Problem-Solving Ethnography Workshop with Shang Liu, Ph.D. candidate in Sociology, Univ. of Southern California (Zoom Link)

"Schools of Civic Subordination: Independent, Participation-oriented NGOs training the Chinese State’s Good Students"

What kinds of state-citizen relationships can NGOs build through civic engagement projects in an authoritarian context? Using evidence from participant observations in two independent Chinese NGOs’ environmental civic projects that aim to engage a wide range of ordinary citizens, this article finds that civic engagement is practiced as training citizens’ knowledge about and subordination of the powerful authoritarian state. The two civic participation models/styles are summarized as “dedicated state adjunct,” which transforms citizens to be passionate assistants to the state’s needs; or “contradictory state critic,” which encourages citizens to be skeptical of the state while keeps them from confronting the state. These two models correlate with two different NGO professionals’ divergent ways of imagining the Chinese state and society in their everyday work. And through a self-censorship process featured by the selection of ideal citizen participants and appropriate project activities, both models of civic engagement unintentionally become defenders of the political status quo and extensions of the state’s authority. 


[1] Monday, October 23, 2023 at 10:00–11:30 am (Pacific) / 1:00-2:30 pm (Eastern)

Problem-Solving Ethnography Workshop with Arnab Chakraborty, Ph.D. candidate in Sociology, Univ. of Southern California (Zoom Link)

"Constructing Dignified Selves at Work and the Implications for Worker Organizing"
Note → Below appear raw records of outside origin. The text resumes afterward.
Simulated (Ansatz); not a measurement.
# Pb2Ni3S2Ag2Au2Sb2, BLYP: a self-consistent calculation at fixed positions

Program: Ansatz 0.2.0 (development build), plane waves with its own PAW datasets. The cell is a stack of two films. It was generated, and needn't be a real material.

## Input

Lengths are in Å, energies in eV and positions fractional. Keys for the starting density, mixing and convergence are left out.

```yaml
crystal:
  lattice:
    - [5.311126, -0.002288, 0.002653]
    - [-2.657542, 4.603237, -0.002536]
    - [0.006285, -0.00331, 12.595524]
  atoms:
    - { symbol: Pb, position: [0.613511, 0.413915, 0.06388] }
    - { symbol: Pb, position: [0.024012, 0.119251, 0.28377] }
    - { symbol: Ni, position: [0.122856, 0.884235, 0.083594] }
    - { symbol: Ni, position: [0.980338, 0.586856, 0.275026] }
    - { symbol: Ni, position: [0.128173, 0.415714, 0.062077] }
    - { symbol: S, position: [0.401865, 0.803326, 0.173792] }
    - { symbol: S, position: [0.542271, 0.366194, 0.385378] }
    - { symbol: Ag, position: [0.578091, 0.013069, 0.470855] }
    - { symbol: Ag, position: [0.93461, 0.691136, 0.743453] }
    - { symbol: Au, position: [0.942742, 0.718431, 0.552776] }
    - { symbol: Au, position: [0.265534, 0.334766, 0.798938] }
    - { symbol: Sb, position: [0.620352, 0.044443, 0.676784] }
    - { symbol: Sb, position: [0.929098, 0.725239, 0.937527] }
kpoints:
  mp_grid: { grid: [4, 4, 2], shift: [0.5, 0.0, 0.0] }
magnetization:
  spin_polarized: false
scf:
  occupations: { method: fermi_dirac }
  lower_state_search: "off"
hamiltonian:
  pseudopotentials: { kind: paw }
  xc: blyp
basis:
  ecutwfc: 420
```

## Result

Activists and scholars have often argued that workplace dignity matters a lot for worker organizing. Yet it is still unclear why dignity is so vital to worker organizing, and how it relates to workplace conditions that generate negative experiences. Ethnographic evidence from organizing efforts among rideshare workers and restaurant workers in Los Angeles suggests that workers actively construct their dignified worker selves. (In)dignity is neither inherent in workplaces, nor do workers always see negative workplace experiences as threats to dignity. Rather, during the interaction in organizing campaigns, workers use legal knowledge, notions of occupational craft, and personal ideas of justice to reflect on workplace experience, in an ongoing process of self-building at work.